The world will not end on Dec. 21, 2012 as some have inferred from clues left by the ancient Mayan civilization, according to Mayan experts.
A 1,300-year-old tablet inscribed with Mayan hieroglyphics was thought to call for the end of the world on Dec. 21, 2012. Scholars, however, claim the tablet calls for the end of a 5,126-year cycle on the date and the return of Bolon Yokte, the Mayan god of creation and war.
“We have to be clear about this. There is no prophecy for 2012,” Erik Velasquez, an etchings specialist at the National Autonomous University of Mexico (UNAM), told Reuters. “It’s a marketing fallacy.”
Conspiracy theories began to take hold about the end of the days after a 1987 book by Jose Arguelles declared an impending apocalypse based on the Mayan calendar.
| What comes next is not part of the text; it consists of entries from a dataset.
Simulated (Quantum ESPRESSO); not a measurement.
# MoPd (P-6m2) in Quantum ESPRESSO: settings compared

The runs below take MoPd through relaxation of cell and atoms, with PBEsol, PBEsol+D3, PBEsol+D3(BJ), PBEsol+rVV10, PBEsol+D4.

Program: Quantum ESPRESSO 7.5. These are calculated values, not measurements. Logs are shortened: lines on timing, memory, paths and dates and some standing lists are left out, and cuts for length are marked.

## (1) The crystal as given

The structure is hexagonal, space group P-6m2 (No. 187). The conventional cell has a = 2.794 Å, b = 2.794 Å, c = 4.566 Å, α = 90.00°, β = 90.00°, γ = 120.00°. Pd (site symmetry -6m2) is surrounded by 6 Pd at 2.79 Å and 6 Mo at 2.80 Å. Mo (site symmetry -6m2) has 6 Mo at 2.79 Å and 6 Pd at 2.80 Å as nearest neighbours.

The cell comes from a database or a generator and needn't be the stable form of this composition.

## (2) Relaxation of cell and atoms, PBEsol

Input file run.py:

The National Institute of Anthropological History in Mexico is just one organization out of many that characters the apocalyptic claims as typical of modern society.
“The West’s messianic thinking has distorted the world view of ancient civilizations like the Mayans,” the institute said in a statement.
Out of the 15,000 recognized Mayan texts found amidst the ruins, only two mention 2012 - and one of those mentions was found weeks ago. Indeed, believers of the impending doom see the recent find as yet another warning sign.
At the core of the debate between anthropologists trying to dispel doomsday scenarios and theorists convinced of heretofore unknown annihilation is the interpretation of what happens at the end of a Mayan calendar cycle.
Experts are quick to mention that at the end of a Mayan calendar cycle, the world is not destroyed, but is transformed by the visiting god - in this case Bolon Yokte.
It is worth noting that even the Mayans did not see the changing of a cycle in their existence - scholars place the run of their civilization from 2000 B.C. to 250 A.D. The last cycle change would have occurred in 3114 B.C.
Experts remind theorists that ancient civilizations like the Mayans could not and did not predict modern problems.
“The Mayans did not think about humanity, global warming or predict the poles would fuse together,” Alfonso Ladena, a professor from the Complutense University of Madrid, told Reuters. “We project our worries on them.”